A futuristic architecture, still deeply rooted in tradition, technologically bold but with a romantic nature, constantly seeking a (re)balance in the relationship between man and nature: it seems like an oxymoron (and indeed it is) but it is not surprising that contrasts are a key to understanding contemporary reality in all its complexity, as taught by the ancient Chinese doctrine of yin and yang and demonstrated by the work of architect Ma Yansong, founder of MAD (and guest editor of Domus 2026).
Trained at Zaha Hadid's school, since founding his studio in Beijing in 2004 (now also with offices in Los Angeles and Rome), Ma Yansong has developed a design language that, breaking free from the intellectual rigour of the Modern Movement, considered oppressive, reclaims the connection between the natural (external) landscape and the human (internal) landscape as a vehicle for a sensory, if not spiritual and cathartic, experience of built space, in response to the often dehumanising conditions of massified and serialised contemporary urban development.
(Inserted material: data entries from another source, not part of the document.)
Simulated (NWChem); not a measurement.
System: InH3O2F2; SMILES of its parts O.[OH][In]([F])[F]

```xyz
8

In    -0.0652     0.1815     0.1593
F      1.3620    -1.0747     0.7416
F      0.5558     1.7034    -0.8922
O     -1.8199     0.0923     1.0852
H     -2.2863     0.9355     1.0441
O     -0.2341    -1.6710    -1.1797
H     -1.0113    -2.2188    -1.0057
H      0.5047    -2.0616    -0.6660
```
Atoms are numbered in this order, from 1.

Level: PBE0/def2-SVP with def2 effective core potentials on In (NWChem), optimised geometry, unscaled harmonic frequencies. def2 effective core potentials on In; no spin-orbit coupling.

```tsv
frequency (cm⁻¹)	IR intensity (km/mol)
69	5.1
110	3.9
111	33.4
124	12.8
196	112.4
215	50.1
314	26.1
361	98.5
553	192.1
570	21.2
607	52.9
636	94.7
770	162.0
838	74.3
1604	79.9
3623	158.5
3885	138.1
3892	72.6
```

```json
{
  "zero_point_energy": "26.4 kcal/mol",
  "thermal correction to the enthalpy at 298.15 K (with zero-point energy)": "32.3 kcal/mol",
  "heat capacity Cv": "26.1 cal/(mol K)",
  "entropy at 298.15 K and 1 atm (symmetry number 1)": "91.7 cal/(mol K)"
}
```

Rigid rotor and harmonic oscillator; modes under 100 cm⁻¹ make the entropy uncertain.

A conceptual approach that draws inspiration from the ancient Chinese painting tradition of "shanshui" (focused on the representation of natural landscapes where mountains and rivers, waterfalls and forests are integrated in different but harmonious configurations, Ed.) and which Ma Yansong expresses in the concept of "Shanshui City", as described in the 2015 book of the same name: not a utopian ideal of a garden city or a vernacular city modelled on mimetic rhetoric, but an integrated human-nature ecosystem in which the functional and performance requirements of contemporary living are integrated with an awakening of the individual from the emotional numbness induced by an increasingly materialistic and globalised society.
The result is a visionary and emotively disruptive architecture which, as Paul Goldberger observes in the preface to the book "MAD Rhapsody" (2021), is ideally linked to the works of Antoni Gaudí and Eero Saarinen, combining them with a "dollop of pure fantasy and perhaps a bit of science fiction".
Among the most diverse functional programmes and scales (from urban to architectural and product), new projects and renovations of existing buildings, from Asia to America via Europe, be it conceived for human beings, or goldfishes, we propose a journey through the straightforwardly contemporary, intense, surprising but always deeply intimate – even when monumental – architecture of Ma Yansong, in search of new perceptive and cognitive trajectories.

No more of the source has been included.